Orange (NYSE: FTE), Nokia Corp. (NYSE: NOK) and Yota dominate proceedings in today's trot through the EMEA telecoms headlines.
Some bad news for France Telecom this morning: The European Court of Justice has upheld a 2004 European Commission ruling that the operator received illegal state aid between 1994 and 2002. And now it's payback time. The amount to be recovered is thought to lie somewhere between €798 million (US$1.06 billion) and €1.14 billion ($1.52 billion), plus interest. (See France Telecom in Scrap Over State Aid.)

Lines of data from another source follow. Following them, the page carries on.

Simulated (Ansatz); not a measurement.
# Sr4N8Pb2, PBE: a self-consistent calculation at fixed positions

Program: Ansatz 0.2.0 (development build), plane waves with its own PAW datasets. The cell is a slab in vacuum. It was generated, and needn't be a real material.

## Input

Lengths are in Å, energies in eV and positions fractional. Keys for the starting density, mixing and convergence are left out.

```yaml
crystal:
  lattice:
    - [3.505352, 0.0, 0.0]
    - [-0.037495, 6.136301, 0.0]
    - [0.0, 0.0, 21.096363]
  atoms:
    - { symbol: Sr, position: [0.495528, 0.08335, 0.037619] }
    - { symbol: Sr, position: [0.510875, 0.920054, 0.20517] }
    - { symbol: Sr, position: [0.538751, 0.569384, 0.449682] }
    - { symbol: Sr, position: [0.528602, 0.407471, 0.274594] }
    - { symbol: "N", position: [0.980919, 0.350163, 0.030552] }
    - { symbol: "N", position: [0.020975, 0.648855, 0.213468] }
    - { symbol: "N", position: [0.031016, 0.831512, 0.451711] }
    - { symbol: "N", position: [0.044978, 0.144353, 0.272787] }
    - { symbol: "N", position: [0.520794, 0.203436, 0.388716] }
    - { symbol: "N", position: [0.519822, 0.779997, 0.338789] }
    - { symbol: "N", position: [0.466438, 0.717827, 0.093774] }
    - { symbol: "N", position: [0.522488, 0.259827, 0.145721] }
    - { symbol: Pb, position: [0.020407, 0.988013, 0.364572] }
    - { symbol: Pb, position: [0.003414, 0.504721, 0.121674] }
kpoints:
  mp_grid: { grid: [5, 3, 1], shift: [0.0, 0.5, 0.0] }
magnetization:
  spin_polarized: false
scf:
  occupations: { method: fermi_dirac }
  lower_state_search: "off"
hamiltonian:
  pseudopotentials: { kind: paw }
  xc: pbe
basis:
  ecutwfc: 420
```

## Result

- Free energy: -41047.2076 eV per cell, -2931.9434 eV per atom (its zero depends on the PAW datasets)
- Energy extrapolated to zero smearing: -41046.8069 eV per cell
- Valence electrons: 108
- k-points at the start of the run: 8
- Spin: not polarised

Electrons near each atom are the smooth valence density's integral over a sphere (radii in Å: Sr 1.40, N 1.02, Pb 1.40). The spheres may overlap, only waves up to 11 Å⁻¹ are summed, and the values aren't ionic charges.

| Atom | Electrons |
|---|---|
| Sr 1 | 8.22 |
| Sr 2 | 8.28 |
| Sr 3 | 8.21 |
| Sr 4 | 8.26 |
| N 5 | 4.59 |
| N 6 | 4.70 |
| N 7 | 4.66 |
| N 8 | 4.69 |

The Financial Timesreports that Nokia is to sell Vertu , its "blingphone" subsidiary that specializes in serving the niche -- and frankly more-money-than-sense -- market for "handmade" mobiles containing various shards of precious metals/stones and costing thousands of pounds. (See The Vertu Vanishes and Paltrow's Massive Wedge.)
Navx , a France-based provider of "geolocalized" content for smartphones and GPS systems, is suing Google (Nasdaq: GOOG) in the Paris Commercial Court for €23 million ($30.7 million) in damages for what it sees as the search behemoth's abuse of its dominant position. The case centers on how Google's pay-per-click Adwords system showed -- or failed to show -- Navx's advertisements. (See Navx Seeks €23M in Damages From Google.)